Closed fBedecarrats closed 1 year ago
To make it reproducable one needs to add the following line at the beginning of the code. dir.create("data_s3")
I have run the code and I do not get the same error. The code takes long to run. It is at 71% at the moment and progress is slow at the moment. I will write an update once the code ran through.
The code jsut ran through. I do not have the same issues as you.
Is there something on your side? Maybe try a different machine?
It is really weird! I tried again with only my reprex on a new pod (a clean docker container on the kubernetes platform I use, with only standard parameters) and I have the same problem. But I tried with a different set of protected areas polygons (from a local organization) and it works...

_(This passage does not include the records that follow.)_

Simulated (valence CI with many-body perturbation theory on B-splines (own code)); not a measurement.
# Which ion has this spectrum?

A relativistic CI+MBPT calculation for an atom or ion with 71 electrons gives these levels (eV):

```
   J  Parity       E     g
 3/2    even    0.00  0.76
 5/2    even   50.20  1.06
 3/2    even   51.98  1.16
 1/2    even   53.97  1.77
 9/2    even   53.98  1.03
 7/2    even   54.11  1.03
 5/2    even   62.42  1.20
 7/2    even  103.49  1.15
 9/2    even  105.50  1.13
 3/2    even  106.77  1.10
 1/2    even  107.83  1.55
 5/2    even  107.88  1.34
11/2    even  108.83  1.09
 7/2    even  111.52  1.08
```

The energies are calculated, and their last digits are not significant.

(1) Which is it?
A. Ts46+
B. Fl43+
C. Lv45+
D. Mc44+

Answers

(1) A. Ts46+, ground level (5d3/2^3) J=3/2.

Here is the version that doesn't work, only executing the reprex code at the begining of this issue: However, I did it with a different set of PAs (AP_Vahatra_shp.zip) and here it works. That really seems to be a problem with the pods I'm using, but I don't get what it could be. I would need to reproduce it again with the source code of the calc_indicators() function to clearly identify what is throwing the error.
An idea: could this have something to do with the temp file the function is writing to?
@goergen95 Could you have a look into this? I checked the function calc_indicators, but the bug is not obvious, to me at least.
Are you using Linux @fBedecarrats ? Which rversion are you using and which version of the package?
I am indeed running linux (ubuntu 20.04.5), my R version is 4.2.1 and my {mapme.biodiversity} version is 0.2.1 (from CRAN).
The environment it is running into on Kubernetes is defined in a helm chart here: https://github.com/InseeFrLab/helm-charts-datascience/tree/master/charts/rstudio I will try again later this week on my personal computer that also runs Ubuntu 20.04.
I can confirm the bug on my Mac, however the system does not hang up but keeps on processing all polygons. I also tried it on Ubuntu but there had not been any apparent warning messages. I guess they are just not plotted in the terminal.
Not sure yet what the effect on the output will be since it is still processing. It seems that only some polygons are affected. I furthermore tried to process only a single polygon that seemed to be affected, and the somehow unexpected result was that the error did not appear and processing worked fine.
maybe we could try to use wdpa_clean
function to see whether it has to do with the geometries.
did you try to user the other GFW functions e.g. calc_treecover_area
? It would not solve the bug but might be interesting to see and find the source of the problem.
Sorry for the delay, I was traveling, with unfit conditions to run the tests. I cannot re-run the very same reprex anymore, because {wdpar} seems to have a bug (I see that @Jo-Schie had already raised this issue for this package, but it is still not working on some (my) config apparently: https://github.com/prioritizr/wdpar/issues/63). I am now running a slightly modified reprex:
library(dplyr)
library(sf)
library(mapme.biodiversity)
my_shp <- "https://github.com/mapme-initiative/mapme.biodiversity/files/9746104/AP_Vahatra_shp.zip"
download.file(my_shp, destfile = "Vahatra98AP.zip")
unzip("Vahatra98AP.zip", exdir = "Vahatra")
PA_mada <- st_read("Vahatra/AP_Vahatra.shp", quiet = TRUE) %>%
# Il manque la projection (pas de fichier .prj), on la spécifie à la main
st_set_crs("EPSG:4326")
# Discard points and cast multipolygons as polygons
PA_poly <- PA_mada %>%
st_repair_geometry() %>%
filter(st_geometry_type(.) == "MULTIPOLYGON") %>%
st_cast("POLYGON")
# Create portfolio
PA_poly <- init_portfolio(x = PA_poly,
years = 2000:2020,
outdir = "data_s3/mapme",
cores = 16,
add_resources = TRUE,
verbose = TRUE)
# Get GFW data
PA_poly <- get_resources(x = PA_poly,
resources = c("gfw_treecover", "gfw_lossyear",
"gfw_emissions"))
# Compute indicators
PA_poly <- calc_indicators(x = PA_poly,
indicators = "treecover_area_and_emissions",
min_cover = 10, min_size = 1)
I'll report back when it is done
It works fine with these polygons (note that I added a 'st_repair_geometry()' in the process as there were some topology errors in the custom polygons I used this time). This suggests that the problem reported above is related to the specific polygons fetched by WDPA... I need to make a manual download from WDPA to confirm this.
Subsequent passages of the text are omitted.